You've made one of the classic mistakes: You should never consider anything produced by Hollywood to be in any way a reflection on reality (other than whatever they put in front of an actual, not virtual, camera, and even then you have to be wary). As described in the movie, it has been some years since the moon was shattered.
Yes, it would be possible (with the application of a great deal of force) to shatter the moon in a manner similar to this such that this one frame would be valid. However, to do simply that would result in the pieces either spreading out across the solar system if the pieces were imparted sufficient velocity to escape the moon's gravity, otherwise they would collapse back into an effectively spherical volume again. This frame would only be valid a short time after the moon's shattering, and not after the time period that the movie implies has passed. In actuality, the chunks would variously hit the earth, form a ring around the earth, escape the earth/moon's gravity altogether, and anything that didn't escape would eventually re-coalesce.
A second possibility is that in the shattering of the moon, the moon's angular momentum was increased prior to its disassembly, so that the pieces are orbiting one-another, however, if I recall correctly, the image of the moon in the movie is more-or-less static. However, some of the pieces depicted are very large, they should already be re-forming themselves into smaller spheres. At this scale, under even the moon's lower gravity, solid matter will behave as if it was fluid.

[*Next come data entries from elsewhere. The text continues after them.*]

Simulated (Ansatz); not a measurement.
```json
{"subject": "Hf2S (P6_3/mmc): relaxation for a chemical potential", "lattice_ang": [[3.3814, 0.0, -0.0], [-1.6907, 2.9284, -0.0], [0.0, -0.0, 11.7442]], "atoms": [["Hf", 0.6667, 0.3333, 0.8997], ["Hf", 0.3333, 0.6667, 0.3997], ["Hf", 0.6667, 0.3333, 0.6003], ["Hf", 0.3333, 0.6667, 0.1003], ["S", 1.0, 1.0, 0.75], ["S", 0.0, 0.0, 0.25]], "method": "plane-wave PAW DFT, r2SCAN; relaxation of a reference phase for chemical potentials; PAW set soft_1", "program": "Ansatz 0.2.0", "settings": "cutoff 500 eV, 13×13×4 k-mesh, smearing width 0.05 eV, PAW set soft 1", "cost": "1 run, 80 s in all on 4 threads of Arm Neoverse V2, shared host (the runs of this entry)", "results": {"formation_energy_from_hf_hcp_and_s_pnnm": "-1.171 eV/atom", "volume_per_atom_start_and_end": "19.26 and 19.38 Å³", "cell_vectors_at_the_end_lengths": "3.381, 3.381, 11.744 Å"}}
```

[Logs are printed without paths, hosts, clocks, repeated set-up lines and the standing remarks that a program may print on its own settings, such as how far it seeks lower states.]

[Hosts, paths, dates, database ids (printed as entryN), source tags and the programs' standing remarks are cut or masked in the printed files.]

To actually have a fractured moon orbiting your planet like this, without collapsing, you'd need a huge, pretty implausible (unless you're in a very high-tech sci-fi environment) anti-gravity unit at the centre, keeping everything where it is in a very delicate balance of forces.
For this picture to be valid in isolation, the timeframe we're talking about would be less than an hour, and probably a matter of minutes. However, in the context of the movie, it is not valid at all.